Saul, Arthur (DNB00)
SAUL, ARTHUR (d. 1585), canon of Gloucester, of Gloucestershire origin, was admitted a demy of Magdalen College, Oxford, in 1544–5. He graduated B.A. in 1546, and M.A. 1548–9. He was fellow of Magdalen probably from 1546 to 1553 (Bloxam, Registers of Magdalen, iv. 99). In October of the latter year he was expelled at Bishop Gardiner's visitation (Strype, Eccl. Mem. iii. i. 82). Under Mary he was an exile, and in 1554 was at Strasburg with Alexander Nowell [q. v.] and others (ib. p. 232; Cranmer, p. 450). Under Elizabeth Saul was installed canon of Salisbury in 1559, of Bristol in 1559, and of Gloucester in 1565 (3 June), and was successively rector of Porlock, Somerset (1562), Ubly, Somerset (1565), Deynton, Gloucestershire (1566), and Berkeley, Gloucestershire (1575). He subscribed the canons of 1562 as a member of convocation, but displayed a strong puritan leaning (Strype, Annals, i. i. 489–512). In 1565 he was appointed by Bentham, bishop of Lichfield and Coventry, to visit that diocese, and by Grindal in 1576 to visit the diocese of Gloucester (ib. ii. 188; Grindal, p. 315). Saul died in 1585.

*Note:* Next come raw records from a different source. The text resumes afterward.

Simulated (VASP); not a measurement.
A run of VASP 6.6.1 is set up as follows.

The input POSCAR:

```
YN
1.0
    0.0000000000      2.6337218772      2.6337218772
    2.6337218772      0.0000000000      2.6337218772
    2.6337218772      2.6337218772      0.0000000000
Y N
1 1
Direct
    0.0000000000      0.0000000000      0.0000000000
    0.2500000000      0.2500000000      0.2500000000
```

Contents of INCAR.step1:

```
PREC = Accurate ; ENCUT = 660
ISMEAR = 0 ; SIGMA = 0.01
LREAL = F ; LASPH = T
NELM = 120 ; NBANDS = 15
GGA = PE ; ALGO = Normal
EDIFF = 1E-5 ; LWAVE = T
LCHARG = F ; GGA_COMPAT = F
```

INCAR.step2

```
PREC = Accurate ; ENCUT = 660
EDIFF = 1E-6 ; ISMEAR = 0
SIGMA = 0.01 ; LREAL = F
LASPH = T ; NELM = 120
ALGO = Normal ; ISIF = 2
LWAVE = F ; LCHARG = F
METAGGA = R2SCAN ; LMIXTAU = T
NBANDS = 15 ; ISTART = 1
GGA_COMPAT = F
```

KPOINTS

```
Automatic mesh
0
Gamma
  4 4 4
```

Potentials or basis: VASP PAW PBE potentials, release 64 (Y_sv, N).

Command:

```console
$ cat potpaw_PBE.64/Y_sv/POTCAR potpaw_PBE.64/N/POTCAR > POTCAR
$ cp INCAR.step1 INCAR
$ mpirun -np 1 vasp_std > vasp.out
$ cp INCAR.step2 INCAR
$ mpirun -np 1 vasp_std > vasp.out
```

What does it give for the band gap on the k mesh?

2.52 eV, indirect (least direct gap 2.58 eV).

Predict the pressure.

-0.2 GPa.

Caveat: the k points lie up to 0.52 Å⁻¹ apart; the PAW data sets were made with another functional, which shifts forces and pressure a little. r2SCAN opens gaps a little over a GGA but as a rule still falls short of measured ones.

Arthur Saul (fl. 1614), doubtless the canon's son, was described as a gentleman in April 1571, when he addressed to the Houses of Parliament a ‘Treatise showing the Advantage of the use of the Arquebus over the Bow in Warfare’ (State Papers, Dom., Eliz. xx. 25). In April 1617 he was a prisoner in Newgate, and made a deposition concerning his employment by Secretary Winwood and the archbishop of Canterbury to report what English were at Douay (ib. Jac. I, xci. 20). He was author of ‘The famous Game of Chesse play truely discovered and all doubts resolved, so that by reading this small book thou shall profit more than by the playing a thousand mates,’ London, 1614, 8vo; augmented editions in 1620, 1640, and 1672; dedicated to Lucy Russell, countess of Bedford [q. v.][Authorities as in text; Foster's Alumni Oxon. 1500–1714, s.v. ‘Sawle;’ Clark's Oxford Reg.; Le Neve's Fasti; Wood's Fasti Oxon. i. 128; Fuller's Church Hist. iv. 153, 200.]